Klarna Shares Plunge 68% From IPO as Fair Financing Bets Squeeze Margins
Klarna's second earnings report as a public company has turned into a credibility crisis. The Swedish buy-now-pay-later giant missed its own fourth-quarter guidance for the second consecutive quarter, sending shares down to $12.80—68% below its $40 IPO price from late 2025. The company's current $5 billion market cap represents roughly one-tenth of the $46 billion valuation it commanded in private markets during 2021's fintech boom.
For CFOs watching the BNPL sector, Klarna's stumble offers a case study in how product mix shifts can torpedo near-term profitability even as top-line metrics improve. The company's pivot toward longer-duration loans is creating an accounting mismatch that management either didn't anticipate or failed to communicate—and investors are no longer giving them the benefit of the doubt.
The miss came down to transaction margin dollars, the metric that matters most in BNPL economics. Klarna reported $372 million for the fourth quarter, falling short of the $395 million midpoint it had guided to just eleven weeks earlier in mid-November. That gap—roughly 6%—might seem modest, but it was enough to swing the quarter from expected profit to an actual loss. Making matters worse, Klarna's 2026 forecast for GMV, revenue, transaction margin dollars, and adjusted profit all came in below what analysts had been modeling.
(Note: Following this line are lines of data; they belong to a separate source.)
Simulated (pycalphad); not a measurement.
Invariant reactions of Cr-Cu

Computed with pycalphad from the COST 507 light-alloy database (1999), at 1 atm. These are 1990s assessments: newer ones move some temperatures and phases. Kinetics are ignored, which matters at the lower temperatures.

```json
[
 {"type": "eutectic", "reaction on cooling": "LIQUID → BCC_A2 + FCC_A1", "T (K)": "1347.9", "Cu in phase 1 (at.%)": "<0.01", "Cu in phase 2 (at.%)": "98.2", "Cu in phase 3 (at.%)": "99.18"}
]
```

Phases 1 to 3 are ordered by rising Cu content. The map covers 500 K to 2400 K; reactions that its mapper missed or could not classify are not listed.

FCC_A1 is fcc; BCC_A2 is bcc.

Management's explanation centers on what Klarna calls "fair financing"—interest-bearing installment loans that can stretch up to 24 months, compared to the traditional four-payment, interest-free structure that built the BNPL category. Here's the accounting trap: when Klarna originates a fair financing loan, it must immediately provision for expected credit losses over the full loan term. But the interest income that's supposed to offset those losses? That gets recognized ratably over the 24-month period. It's a classic timing mismatch, and one that suppresses reported profitability in any quarter where fair financing is growing rapidly.
The thing is, this isn't new information. Klarna blamed the same dynamic for its third-quarter miss. Which raises the question: if management knew fair financing was expanding faster than expected, why guide to transaction margins they couldn't hit? Either the credit losses are running hotter than modeled, the interest income assumptions were too optimistic, or the company simply can't forecast its own product mix. None of those answers inspire confidence.
The growth picture adds another layer of concern. Klarna's fourth-quarter GMV came in ahead of expectations at 23% growth on a like-for-like basis (stripping out currency effects and divestitures). But that 23% exactly matched the third quarter's rate, despite acceleration in both fair financing and Klarna Card volumes. The implication: the core Pay in 4 business—the product that made Klarna a verb—is decelerating. For a company that's supposed to be in growth mode, flat sequential growth rates are a yellow flag.
The 2026 outlook compounds the worry. Klarna's GMV forecast implies growth will actually slow compared to the exit rate from 2025. This comes even as the company should be benefiting from expanded payment service provider partnerships (more merchants accepting Klarna), a full year of its exclusive Walmart partnership, rising Klarna Card adoption, and continued fair financing expansion. If growth is slowing with all those tailwinds, what happens when they fade?
The market's verdict is visible in the valuation gap. Klarna now trades at 0.6 times next twelve months' revenue, according to Koyfin data. Compare that to Affirm, the leading U.S. BNPL player, which commands a 5.1x multiple—more than eight times higher. Some of that discount reflects Klarna's European exposure and different unit economics, but an 8x gap suggests investors see fundamentally different business quality.
For finance leaders evaluating BNPL partnerships or watching the sector's evolution, Klarna's trajectory offers a reminder that revenue growth and profitability don't always move in lockstep. The shift to longer-duration, interest-bearing products might make strategic sense for lifetime value, but it creates near-term margin pressure that's proving difficult to forecast. And in public markets, missing your own guidance twice in a row—especially by a company that went public at a premium valuation—erodes trust faster than good quarters can rebuild it.
The question now is whether Klarna can stabilize its forecasting and prove the fair financing strategy will eventually generate the margins management promises, or whether this is a business model transition that's more painful than anticipated. At a $5 billion market cap, the stock is pricing in considerable skepticism.